I sent the editor the complete manuscript on May 16 in one file. After her final edits, I received the manuscript back on May 23. The pagination was checked, etc. and then four final proof books were printed, bound and distributed. There were another two people who lived in remote cities that agreed to proofread from a PDF file.

After receiving input from these six people, I made more than 100 adjustments to the manuscript. An updated PDF was then sent to another person for a QC review. Knowing how easy it is to make an error, the current manuscript was compared to the file that the proof books were printed from. All changes were then placed in a file that was reviewed by my daughter, Aleta, that worked in word processing for a major company. Minor adjustments were then again made to the manuscript.

While these final editing and reviews were taking place, using the “Word Perfect” search and replace for control codes, the manuscript was meticulously reviewed to make sure that everything was correct. Several extra codes were found that needed to be deleted, that caused minor variations that were almost unnoticeable in the printed proof books. In a properly formatted book, there should never be more than a single space, so any multiple spaces were converted to a single space, and there were many. Also any spaces at the beginning or end of a paragraph were searched for and removed. Four missing periods were also found and inserted. Mind you that none of the proofreaders noticed these missing periods, including myself.

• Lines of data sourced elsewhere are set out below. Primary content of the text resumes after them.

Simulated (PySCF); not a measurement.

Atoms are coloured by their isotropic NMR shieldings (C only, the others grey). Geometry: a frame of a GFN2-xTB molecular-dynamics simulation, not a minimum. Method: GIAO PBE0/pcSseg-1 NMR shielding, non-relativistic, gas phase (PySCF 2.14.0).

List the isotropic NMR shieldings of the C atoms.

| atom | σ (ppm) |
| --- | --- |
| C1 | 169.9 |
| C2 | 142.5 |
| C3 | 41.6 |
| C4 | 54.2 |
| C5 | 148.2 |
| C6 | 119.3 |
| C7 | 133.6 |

During all this time, book covers were being designed with valuable suggestions from others and selecting a title for the book. These two items were the most challenging in getting this book ready to be published.

Now, I was ready to save the manuscript as a PDF file, copy it to a CD, along with images for the book covers and spline to send to the publisher. I received a proof book from the publisher in about four weeks, after another cursory review, I signed the release form and the book was published in July, 2008.